Born again Bond: In the new film 007 dies then comes miraculously back to life. What a metaphor for a hero who seemed doomed to sink into self-parody

  • Skyfall has been lauded by critics as perhaps the best bond yet
  • Series lost its way through the Sixties and Seventies
  • Daniel Craig is the 'hardened soldier Fleming intended Bond to be'

To countless men like me who are still schoolboys at heart — and to countless women for whom Daniel Craig’s craggy good looks are cinematic catnip — the universally ecstatic reviews of the new James Bond film make almost shamefully pleasurable reading.

After 50 years, in which the movies have often descended to abject self-parody, Bond is a hero who should, by rights, have long ago shuffled off to the retirement home.

Instead, as Mail film critic Christopher Tookey wrote in later editions of Saturday’s paper, the new 007 adventure, Skyfall, is ‘one of the finest of all time’.

Fight: James Bond (Daniel Craig, left) and Patrice (Ola Rapace, right) battle it out in the new 007 film Skyfall

Fight: James Bond (Daniel Craig, left) and Patrice (Ola Rapace, right) battle it out in the new 007 film Skyfall

Intelligent, bursting with thrilling action set-pieces and filled with top-drawer turns by some of Britain’s finest acting talents — Judi Dench, Ralph Fiennes, Albert Finney — in Tookey’s words, this is a film that assures the future of the Bond franchise ‘for years to come’.

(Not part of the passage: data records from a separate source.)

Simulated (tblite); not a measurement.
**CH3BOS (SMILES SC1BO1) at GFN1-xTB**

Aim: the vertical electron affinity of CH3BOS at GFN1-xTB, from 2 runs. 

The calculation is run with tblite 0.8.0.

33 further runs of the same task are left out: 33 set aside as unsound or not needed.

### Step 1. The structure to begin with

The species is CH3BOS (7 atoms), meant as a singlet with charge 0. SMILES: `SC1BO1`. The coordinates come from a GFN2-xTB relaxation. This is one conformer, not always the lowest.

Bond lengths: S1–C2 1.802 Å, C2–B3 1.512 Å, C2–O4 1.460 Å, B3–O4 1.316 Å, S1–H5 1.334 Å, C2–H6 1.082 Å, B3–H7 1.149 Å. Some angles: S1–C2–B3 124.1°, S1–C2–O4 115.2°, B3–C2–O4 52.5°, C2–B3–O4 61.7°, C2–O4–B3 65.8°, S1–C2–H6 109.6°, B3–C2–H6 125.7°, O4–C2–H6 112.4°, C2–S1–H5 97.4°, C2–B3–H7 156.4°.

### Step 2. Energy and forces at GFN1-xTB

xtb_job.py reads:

The film hits cinemas a week on Friday and its opening sequence is dynamite.

The miniature movie before the credits has become a signature device for the franchise, whether Bond is leaping out of a plane without a parachute or hunting down enemy agents on a ski run. But Skyfall surpasses them all: this time, 007 is killed.

The edge-of-the-seat tension as Daniel Craig’s Bond is resurrected mirrors the extraordinary way that the character has been reinvented over and over, to meet the changing threats of international war-mongering, crime and terror.

Bond was born out of author Ian Fleming’s anger over Hitler’s war against humanity: the massacres by the SS, the indiscriminate bombing of the Luftwaffe.

Fleming, who had been a spymaster during World War II, knew the desperate measures that were necessary in extreme circumstances. Within a few years of armistice, he had invented 007 to act out his ideals: an agent with a licence to do anything and everything necessary to protect the West against evil.

Still strong: The edge-of-the-seat tension as Bond is resurrected mirrors the extraordinary way that the character has been reinvented over and over. Daniel Craig is pictured

Still strong: The edge-of-the-seat tension as Bond is resurrected mirrors the extraordinary way that the character has been reinvented over and over. Daniel Craig is pictured

It was an outlook perfectly suited to the Cold War.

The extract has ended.